Like most investors, you might know about the tax benefits of ELSS funds in old tax regime of Income Tax Act, 1961. But do you also know that these funds come with a 3-year lock-in period? Or that tax deductions are applicable only on the principal investments in an ELSS funds in old tax regime? If not, then you’re not alone.
Many investors overlook these things and much more. That’s why, in this article, we have discussed some of the most common mistake’s investors make while investing in ELSS funds. We’ve also covered solutions for each so you know exactly how to tackle these issues!
Table of Content
What are ELSS Funds?
ELSS or Equity-Linked Savings Schemes are a type of open-ended equity-oriented tax-saving mutual fund scheme that offer tax benefit in old tax regime under section 80C of the Income Tax Act. In fact, they are the only type of mutual fund scheme that’s eligible for tax benefits.
Let’s have a look at the key characteristics and features of ELSS funds:
ELSS funds have to invest at least 80% of their assets into equity and equity-linked instruments. (in accordance with Equity Linked Saving Scheme, 2005 notified by Ministry of Finance).
You can claim an annual deduction of up to Rs. 1.5 Lakhs on the invested principal as ELSS mutual fund tax benefits under the old tax regime.
ELSS funds come with a 3-year lock-in window during which you cannot withdraw your investment.
7 Common Mistakes to Avoid When Investing in ELSS Funds
1. Ignoring the 3-Year Lock-in Period
You might be aware of the mandatory 3-year lock-in window of an ELSS fund, which is also the shortest among all tax-saving 80C instruments. But there’s more to this lock-in period:
If you invest via SIPs, the 3-year lock-in is applicable to each SIP installment separately.
So, if you invest Rs. 5,000 in January, this amount stays locked until January 3 years later and so on.
This means, you won’t be able to withdraw the entire corpus after the completion of 3 years from your 1st SIP Installment.

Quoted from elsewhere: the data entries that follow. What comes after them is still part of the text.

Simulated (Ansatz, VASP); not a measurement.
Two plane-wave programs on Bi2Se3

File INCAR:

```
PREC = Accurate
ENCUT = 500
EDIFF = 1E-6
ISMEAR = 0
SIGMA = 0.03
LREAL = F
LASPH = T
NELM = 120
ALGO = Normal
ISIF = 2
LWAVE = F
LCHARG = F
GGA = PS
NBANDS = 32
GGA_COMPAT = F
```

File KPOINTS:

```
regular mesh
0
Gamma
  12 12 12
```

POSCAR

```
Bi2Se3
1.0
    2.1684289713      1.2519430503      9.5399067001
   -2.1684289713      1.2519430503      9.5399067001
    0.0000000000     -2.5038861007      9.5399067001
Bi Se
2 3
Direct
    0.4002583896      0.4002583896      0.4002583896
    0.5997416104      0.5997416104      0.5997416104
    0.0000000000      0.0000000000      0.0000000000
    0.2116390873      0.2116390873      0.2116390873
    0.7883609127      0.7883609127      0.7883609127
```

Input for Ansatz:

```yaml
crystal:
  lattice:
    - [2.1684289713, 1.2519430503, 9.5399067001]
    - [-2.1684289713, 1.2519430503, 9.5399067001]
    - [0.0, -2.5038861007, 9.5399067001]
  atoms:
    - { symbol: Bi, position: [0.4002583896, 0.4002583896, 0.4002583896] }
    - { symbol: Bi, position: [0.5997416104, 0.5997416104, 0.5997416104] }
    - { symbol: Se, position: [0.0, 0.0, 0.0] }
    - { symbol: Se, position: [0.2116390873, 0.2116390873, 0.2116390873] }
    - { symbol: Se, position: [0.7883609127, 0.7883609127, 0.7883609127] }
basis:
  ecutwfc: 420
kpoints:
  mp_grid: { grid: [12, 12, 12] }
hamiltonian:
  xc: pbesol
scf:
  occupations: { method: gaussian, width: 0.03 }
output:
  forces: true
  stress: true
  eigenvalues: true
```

Solution: Consider planning your ELSS fund investments to line-up with your future milestones to avoid liquidity issues. You may also consider a lump-sum approach if you anticipate needing the corpus after 3 years.
2. Investing in Multiple ELSS Funds
Another common mistake investors make with ELSS funds is investing in multiple schemes from different AMCs. This can create issues for your portfolio because:
Investing in multiple ELSS funds may dilute the diversification of your portfolio since many funds may invest in the same underlying stocks. This can increase portfolio risks and compromise potential returns.
When it comes to ELSS fund tax benefits, you can only claim up to Rs. 1.5 Lakhs in a financial year (cumulative under the 80C limit under old tax regime. So, investing in multiple ELSS funds will not give you extra benefits.
Solution: Do your research well and stick to one ELSS fund instead of adding multiple schemes from different AMCs.
3. Investing Only Rs. 1.5 Lakhs into the Fund
There is a very common misconception among investors that you can invest only up to Rs. 1.5 Lakhs into an ELSS fund. In reality:
There is no upper limit to how much you can invest in an ELSS fund.
You can only claim deductions of up to Rs. 1.5 Lakh on the principal sum under the old tax regime, regardless of how much you invest in the fund.
Solution: Don’t think that you have to restrict yourself to the Rs. 1.5 Lakh limit. Plan your investment based on your risk appetite, goals, and time horizon.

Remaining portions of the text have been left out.